Kingsbury said the direct communication with Cardinals defensive coordinator Vance Joseph before every play benefits Simmons.
“Really having Vance be able to talk him through some things I think locks him in snap to snap, which has been helpful,” Kingsbury said. “And just him having a better knowledge of our defensive terminologies, what we’re trying to get to. It’s really been a win-win for us so far. I think he has a better feel for what we’re trying to do, and then Vance will talk him through some things pre-snap I think will really help him as well.”
The Frankenstein-built defender has experience at Star in the past. Former Clemson defensive coordinator Brent Venables, now the head football coach at Oklahoma, deployed Simmons in a variety of fashions during the 2019 season. Simmons played over 100 snaps at five different positions and became one of the best defenders in college football. He was a true chess piece who altered schemes with his presence.

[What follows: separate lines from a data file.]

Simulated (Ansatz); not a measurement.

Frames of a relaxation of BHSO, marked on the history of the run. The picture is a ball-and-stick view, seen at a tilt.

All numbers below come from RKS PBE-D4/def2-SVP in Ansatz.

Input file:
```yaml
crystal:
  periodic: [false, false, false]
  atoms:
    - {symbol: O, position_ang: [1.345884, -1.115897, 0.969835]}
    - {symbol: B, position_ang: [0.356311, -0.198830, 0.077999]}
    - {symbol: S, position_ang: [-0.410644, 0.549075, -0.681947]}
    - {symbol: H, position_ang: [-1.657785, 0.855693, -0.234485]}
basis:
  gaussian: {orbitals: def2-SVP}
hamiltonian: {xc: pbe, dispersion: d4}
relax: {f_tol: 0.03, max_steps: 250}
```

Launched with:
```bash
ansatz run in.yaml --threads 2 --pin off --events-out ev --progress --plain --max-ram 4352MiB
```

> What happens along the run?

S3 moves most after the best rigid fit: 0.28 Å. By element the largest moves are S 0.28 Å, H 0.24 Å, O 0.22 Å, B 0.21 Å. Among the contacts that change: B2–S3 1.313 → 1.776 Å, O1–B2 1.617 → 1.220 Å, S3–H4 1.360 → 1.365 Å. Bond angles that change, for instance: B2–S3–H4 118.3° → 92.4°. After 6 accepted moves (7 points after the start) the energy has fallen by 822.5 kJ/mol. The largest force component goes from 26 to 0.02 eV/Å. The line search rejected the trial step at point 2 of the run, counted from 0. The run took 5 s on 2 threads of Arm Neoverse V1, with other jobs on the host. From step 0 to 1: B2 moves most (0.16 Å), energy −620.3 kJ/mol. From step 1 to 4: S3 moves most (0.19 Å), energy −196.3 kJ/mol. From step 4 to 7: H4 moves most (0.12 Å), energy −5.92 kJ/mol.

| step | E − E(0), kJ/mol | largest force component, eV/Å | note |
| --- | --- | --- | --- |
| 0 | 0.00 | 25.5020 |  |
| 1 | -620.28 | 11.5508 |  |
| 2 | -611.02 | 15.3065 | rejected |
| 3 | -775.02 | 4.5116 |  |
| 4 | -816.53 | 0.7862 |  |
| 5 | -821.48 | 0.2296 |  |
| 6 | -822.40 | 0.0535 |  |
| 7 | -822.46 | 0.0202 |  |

“Clemson put Isaiah Simmons in space a lot,” Sikkema said. “They allowed him to cover all sorts of ground, both before and after the ball was thrown. And when he was playing linebacker, he basically had one job. In a lot of his linebacker clips, he was screaming downhill, blitzing, trying to block shed, all that stuff.
“So, when Simmons was playing linebacker in college, it felt like there wasn’t a lot of thinking that he even needed to do, whereas a lot of his coverage value work came in a lot more space. It came from the slot position. It came from the safety position. That’s something that the Cardinals are clearly searching more for.”
The tape speaks for itself. Simmons registered 102 tackles, eight sacks, and three interceptions as a mobile wrecking ball for Clemson in 2019. He was the sixth unanimous All-American in school history. He earned ACC Defensive Player of the Year honors and won the Butkus Award, given to the nation’s top linebacker.
Smith played weakside linebacker for the Tigers at the same time as Simmons. He was able to witness firsthand the extraordinary athlete who could track down quarterbacks on one play, then blanket receivers on the next.
“He’s a freak,” Smith said of Simmons. “His size and speed, athleticism, quickness, even his strength, those are just complete outliers for the Star position. You don’t see anybody in the NFL or even in college football who looks like that and are able to do the things that he does.”
Simmons has tremendous speed for his size to close on targets, which he used effectively on blitzes. He single handedly blew up an obvious passing situation against Syracuse. Simmons aligned at strong safety on fourth-and-2 in the third quarter. His downhill speed and instincts of the play’s commencement allowed him to thump the quarterback swiftly after Clemson’s coverage took away the offense’s first read.
“Timing is very key on blitzes,” Smith said. “He was excellent at that. He was able to close that gap super fast. It’s all a testament to Isaiah understanding the quarterback’s mannerisms.”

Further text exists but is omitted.